All you need to know for this week's Europa League ties

We preview the European openers for Aston Villa and Nottingham Forest

As the UEFA Europa League returns this week, football writer Ben Bloom previews the Premier League clubs' fixtures and assesses their opponents.

The UEFA Europa League is back, and two English clubs are looking to emulate the success of their fellow Premier League sides who competed in it last season.

Despite their respective domestic struggles, Tottenham Hotspur and Manchester United ensured there was an all-English Europa League final in May, with the London side prevailing 1-0 in Bilbao.

Now it is the turn of Aston Villa and Nottingham Forest to see if they can replicate Spurs and Man Utd's march through the league phase and every knockout round.

Crystal Palace had been due to take one of English football’s Europa League spots by virtue of their FA Cup triumph, which secured the club’s first ever major piece of silverware.

However, UEFA rejected Palace's admission to this season’s Europa League, and instead put them in the UEFA Conference League, because of a breach of the multi-club ownership rules set by European football’s governing body.

Forest, who originally qualified for the Conference League after finishing seventh in the Premier League last season, have subsequently moved up to the Europa League.

Both Villa and Forest begin their Europa League campaign in the competition’s league phase, which was expanded to 36 teams under a new format inaugurated in 2024/25. Each club will play eight games against opponents from other nations – the fixtures were decided in last month’s draw – to determine the overall league standings.

The top eight teams will advance straight to the round of 16, the clubs ranked ninth to 24th will contest the knockout phase play-offs, and the sides who occupy the places from 25th to 36th will be eliminated.

While Europa League fixtures will continue to occupy their traditional Thursday slot throughout the season, this opening week has been granted exclusivity over other European competitions, with matches spread across both Wednesday and Thursday.

Real Betis v Nottingham Forest
Wednesday 24 September, 20:00 BST

Guiding Forest’s return to European football after 30 years away from continental activity is a man who knows this competition well.

Ange Postecoglou was the mastermind behind Spurs' Europa League triumph last season – a fact that was almost certainly a key factor in his appointment at Forest.

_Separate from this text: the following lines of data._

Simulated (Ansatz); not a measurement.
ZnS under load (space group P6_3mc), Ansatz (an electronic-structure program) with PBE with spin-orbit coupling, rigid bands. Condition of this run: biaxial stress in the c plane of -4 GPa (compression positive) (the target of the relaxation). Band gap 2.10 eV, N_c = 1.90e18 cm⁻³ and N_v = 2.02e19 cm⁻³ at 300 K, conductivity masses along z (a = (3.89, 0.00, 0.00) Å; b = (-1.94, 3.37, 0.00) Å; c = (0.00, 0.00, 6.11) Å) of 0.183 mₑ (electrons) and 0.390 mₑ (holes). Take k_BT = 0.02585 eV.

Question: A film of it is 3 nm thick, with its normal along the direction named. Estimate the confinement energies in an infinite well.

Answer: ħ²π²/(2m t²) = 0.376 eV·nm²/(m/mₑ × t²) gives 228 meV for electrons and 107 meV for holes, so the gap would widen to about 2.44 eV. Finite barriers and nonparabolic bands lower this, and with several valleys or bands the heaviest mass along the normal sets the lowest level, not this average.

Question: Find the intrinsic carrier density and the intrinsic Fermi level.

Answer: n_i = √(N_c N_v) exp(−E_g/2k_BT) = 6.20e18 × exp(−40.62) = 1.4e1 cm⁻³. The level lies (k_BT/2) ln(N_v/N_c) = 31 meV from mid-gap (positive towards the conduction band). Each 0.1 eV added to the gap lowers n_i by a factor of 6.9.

However, the Australian’s tenure has not got off to the best of starts – Forest are winless in his first three games – but Postecoglou showed with Spurs last season that domestic unrest need not inhibit European aspirations.

His new club have a fine pedigree as double European Cup winners in 1978/79 and 1979/80, but they are about to play in Europe for the first time since 1996. Forest only returned to the Premier League four seasons ago after 23 years out of the top flight.

Their opening Europa League opponents are Real Betis, who reached their first ever European final in May, losing 4-1 to Chelsea in the Conference League showpiece.

Manuel Pellegrini's side are looking to build on a sixth-place finish in La Liga last season and have lost just once in six league games so far this campaign, despite having to make do without the inspirational figure of captain Isco, who fractured his leg in a pre-season friendly.

The hosts’ main threat is likely to come from Colombian striker Cucho Hernandez – once of Watford – and former Man Utd winger Antony, who left Old Trafford on a permanent basis at the start of this month.

Aston Villa v Bologna
Thursday 25 September, 20:00 BST

So far this season, Villa have looked a shadow of the side that excelled in 2024/25, when giving eventual winners Paris Saint-Germain a fright in the Champions League quarter-finals and only narrowly failing to qualify for that competition again on the final day of the Premier League season.

Having gone four Premier League games without even scoring prior to last weekend, they finally found the net against Sunderland but could only draw 1-1, leaving them as one of just two top-flight clubs without a win this term.

Nonetheless, given Villa's performances last season, and the quality of their squad, they enter the Europa League as many people’s favourites to win a first piece of European silverware since lifting the European Cup in 1981/82.

Doing so would give Unai Emery – already the most successful manager in Europa League/UEFA Cup history – a fifth success in the competition, having already won it three times with Sevilla and once with Villarreal.

The Villans begin their Europa League campaign by welcoming Bologna to Villa Park for the second time in as many seasons, after beating the Italian side 2-0 in the league phase of the Champions League last October.

Bologna only finished ninth in Serie A last season, but Vincenzo Italiano's side won the Coppa Italia to claim the club's first major trophy since 1973/74.

Riccardo Orsolini, their leading goalscorer in that campaign, has continued his scoring touch in a mixed start to the season. The Italian winger has scored in two wins, but Bologna have lost their other two Serie A games.

Bologna have never beaten an English team in four UEFA competition matches.